CrossMappings.ccmMethod
ccm(source,
        target,
        timeseries_lengths;
        kwargs...) -> Vector{Vector{Float64}}

Algorithm

Compute the cross mapping between a source series and a target series over different timeseries_lengths.

Arguments

  • source: The data series representing the putative source process.
  • target: The data series representing the putative target process.
  • timeseries_lengths: Time series length(s) for which to compute the cross mapping(s).
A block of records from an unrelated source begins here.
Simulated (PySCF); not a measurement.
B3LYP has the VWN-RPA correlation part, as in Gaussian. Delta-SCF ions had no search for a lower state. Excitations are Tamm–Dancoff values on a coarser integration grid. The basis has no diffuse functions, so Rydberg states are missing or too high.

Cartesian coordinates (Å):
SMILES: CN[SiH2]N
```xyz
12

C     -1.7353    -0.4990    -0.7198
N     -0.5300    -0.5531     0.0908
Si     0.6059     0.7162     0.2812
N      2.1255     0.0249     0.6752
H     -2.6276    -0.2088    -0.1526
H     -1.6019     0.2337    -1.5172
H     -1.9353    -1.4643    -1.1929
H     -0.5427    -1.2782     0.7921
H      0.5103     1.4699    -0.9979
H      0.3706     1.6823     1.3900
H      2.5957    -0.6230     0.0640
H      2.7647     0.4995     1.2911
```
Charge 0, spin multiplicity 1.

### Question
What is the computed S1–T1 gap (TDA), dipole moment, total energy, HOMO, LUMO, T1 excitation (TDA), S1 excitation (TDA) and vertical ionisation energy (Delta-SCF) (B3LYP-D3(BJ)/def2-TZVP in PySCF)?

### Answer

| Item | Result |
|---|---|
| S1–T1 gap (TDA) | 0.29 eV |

Keyword arguments to crossmap

  • dim: The dimension of the state space reconstruction (delay embedding) constructed from the target series. Default is dim = 3.
  • τ: The embedding lag for the delay embedding constructed from target. Default is τ = 1.
  • η: The prediction lag to use when predicting scalar values of source fromthe delay embedding of target. η > 0 are forward lags (causal; source's past influences target's future), and η < 0 are backwards lags (non-causal; source's' future influences target's past). Adjust the prediction lag if you want to performed lagged ccm (Ye et al., 2015). Default is η = 0, as in Sugihara et al. (2012). Note: The sign of the lag η is organized to conform with the conventions in TransferEntropy.jl, and is opposite to the convention used in the rEDM package (Ye et al., 2016).
  • libsize: Among how many delay embedding points should we sample time indices and look for nearest neighbours at each cross mapping realization (of which there are n_reps)?
  • n_reps: The number of times we draw a library of libsize points from the delay embedding of target and try to predict source values. Equivalently, how many times do we cross map for this value of libsize? Default is n_reps = 100.
  • replace: Sample delay embedding points with replacement? Default is replace = true.
  • theiler_window: How many temporal neighbors of the delay embedding point target_embedding(t) to exclude when searching for neighbors to determine weights for predicting the scalar point source(t + η). Default is theiler_window = 0.
  • tree_type: The type of tree to build when looking for nearest neighbors. Must be a tree type from NearestNeighbors.jl. For now, this is either BruteTree, KDTree or BallTree.
  • distance_metric: An instance of a Metric from Distances.jl. BallTree and BruteTree work with any Metric. KDTree only works with the axis aligned metrics Euclidean, Chebyshev, Minkowski and Cityblock. Default is metric = Euclidean() (note the instantiation of the metric).
  • correspondence_measure: The function that computes the correspondence between actual values of source and predicted values. Can be any function returning a similarity measure between two vectors of values. Default is correspondence_measure = StatsBase.cor, which returns values on $[-1, 1]$. In this case, any negative values are usually filtered out (interpreted as zero coupling) and a value of $1$ means perfect prediction. Sugihara et al. (2012) also proposes to use the root mean square deviation, for which a value of $0$ would be perfect prediction.

References

Sugihara, George, et al. "Detecting causality in complex ecosystems." Science (2012): 1227079. http://science.sciencemag.org/content/early/2012/09/19/science.1227079

Ye, Hao, et al. "Distinguishing time-delayed causal interactions using convergent cross mapping." Scientific Reports 5 (2015): 14750. https://www.nature.com/articles/srep14750

Ye, H., et al. "rEDM: Applications of empirical dynamic modeling from time series." R Package Version 0.4 7 (2016). https://cran.r-project.org/web/packages/rEDM/index.html

CrossMappings.ccm_with_summaryMethod
ccm_with_summary(source,
        target,
        timeseries_lengths;
        average_measure::Symbol = :median,
        uncertainty_measure::Symbol = :quantile,
        quantiles = [0.327, 0.673],
        kwargs...)

Algorithm

Compute the cross mapping between a source series and a target series over different timeseries_lengths and return summary statistics of the results.

Arguments

  • source: The data series representing the putative source process.
  • target: The data series representing the putative target process.
  • timeseries_lengths: Time series length(s) for which to compute the cross mapping(s).

Summary keyword arguments

  • average_measure: Either :median or :mean. Default is :median.
  • uncertainty_measure: Either :quantile or :std. Default is :quantile.
  • quantiles: Compute uncertainty over quantile(s) if uncertainty_measure is :quantile. Default is [0.327, 0.673], roughly corresponding to 1s for normally distributed data.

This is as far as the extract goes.